Making a statement for improving transparency and convenience for labor, H&M on Wednesday became the first fashion retailer to join a movement to digitize cash payments for workers in its supply chain.

The Better Than Cash Alliance, which is part of the United Nations Capital Development Fund has 60 members, more than 25 of which are governments across the world. The organization focuses on the use of digitization to replace cash, leading to greater security, financial inclusion and economic and time savings for workers.

“This will improve the livelihoods of its workforce, enhance transparency and cut factory costs,” Gustav Lovén, global social sustainability manager for H&M Group, told WWD.

Sixty-five percent of the 1.6 million people employed along H&M group’s supply chain are women, many of whom have limited access to the financial services they need to create a better life for themselves and their families. “What is so great about this is that we can move forward in using technology to drive social impact together along with sustainability,” he said, adding that the initiative would start in the countries where the alliance is already working, which overlaps with H&M sourcing. These include countries like Bangladesh, India, Pakistan and Vietnam, but will continue to expand across other areas.

On Wednesday, the Better Than Cash Alliance also released a report about the Bangladesh garment sector based on a survey conducted by the World Bank. Called “Digitizing Wage Payments in Bangladesh’s Garment Production Sector,” the report highlights the fact that digital payments can bring about more economic freedom for workers, as well as lower costs for factory owners.

More than 80 percent of the four million workers in the apparel industry in Bangladesh are women.

The report is especially relevant given that the theme for International Women’s Day this year is “Women in the Changing World of Work: Planet 50-50 by 2030.”

The report noted that women often have limited control over their earnings when paid in cash, due to a tendency for household finances to be controlled by males. Cash wage payments can be more easily stolen or misappropriated; records of these were more difficult to maintain accurately, and are more frequently subject to human error and can reduce productivity, the report noted.

One of the key points of digital payments is ensuring the accuracy of workers’ payments and reducing the risk of loss or theft of wages for workers.

In Bangladesh, for example where 90 percent of the $40.4 billion in wage payments are made in cash, increasing the digital payments could have a dramatic effect.

Tidhar Wald, head of government relations and public policy at the Better Than Cash Alliance, said that, when paying workers in cash, the anonymity, the lack of traceablility, the elusiveness of cash payments make it very difficult to account for these payments. Moving to digital payments helps governments, factories and brands, he explained.

The survey of apparel factories in Bangladesh that have already introduced electronic wage payments found that workers preferred the safety and convenience of digital payments. Employees’ satisfaction rises over time, and is higher in the second year after the shift, the survey concluded.
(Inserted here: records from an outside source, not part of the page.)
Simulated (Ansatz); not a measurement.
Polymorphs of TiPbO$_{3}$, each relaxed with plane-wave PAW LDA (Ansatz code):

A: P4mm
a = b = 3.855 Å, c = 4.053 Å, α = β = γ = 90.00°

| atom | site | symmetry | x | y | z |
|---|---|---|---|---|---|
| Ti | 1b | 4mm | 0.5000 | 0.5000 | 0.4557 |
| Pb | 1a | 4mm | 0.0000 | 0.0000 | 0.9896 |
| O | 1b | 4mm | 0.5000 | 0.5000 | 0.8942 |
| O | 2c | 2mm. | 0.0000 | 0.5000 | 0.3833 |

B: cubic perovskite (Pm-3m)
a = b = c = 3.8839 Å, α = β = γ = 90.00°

“Across factories surveyed, the costs of paying wages in cash were considerable. The survey highlights the opportunity cost of loss production borne by factories when wage disbursement is made in cash. It estimates that each worker spent on average 18 minutes per month off the production line to receive their wages in cash. This equates to 750 hours of lost revenue from production per month for a factory with 2,500 employees,” the report noted.

However, as Gustav Lovén of H&M observed, collaboration continues to be key to the process of change.

“We are trying to take a lead to transform the fashion industry, but transforming an industry is not something we can do on our own. That is something to be done in collaboration with other like-minded companies, stakeholders including our suppliers, the government, civil society other international organizations. By increasing those kind of partnerships we can sustain change, which we are fully determined to do,” he said.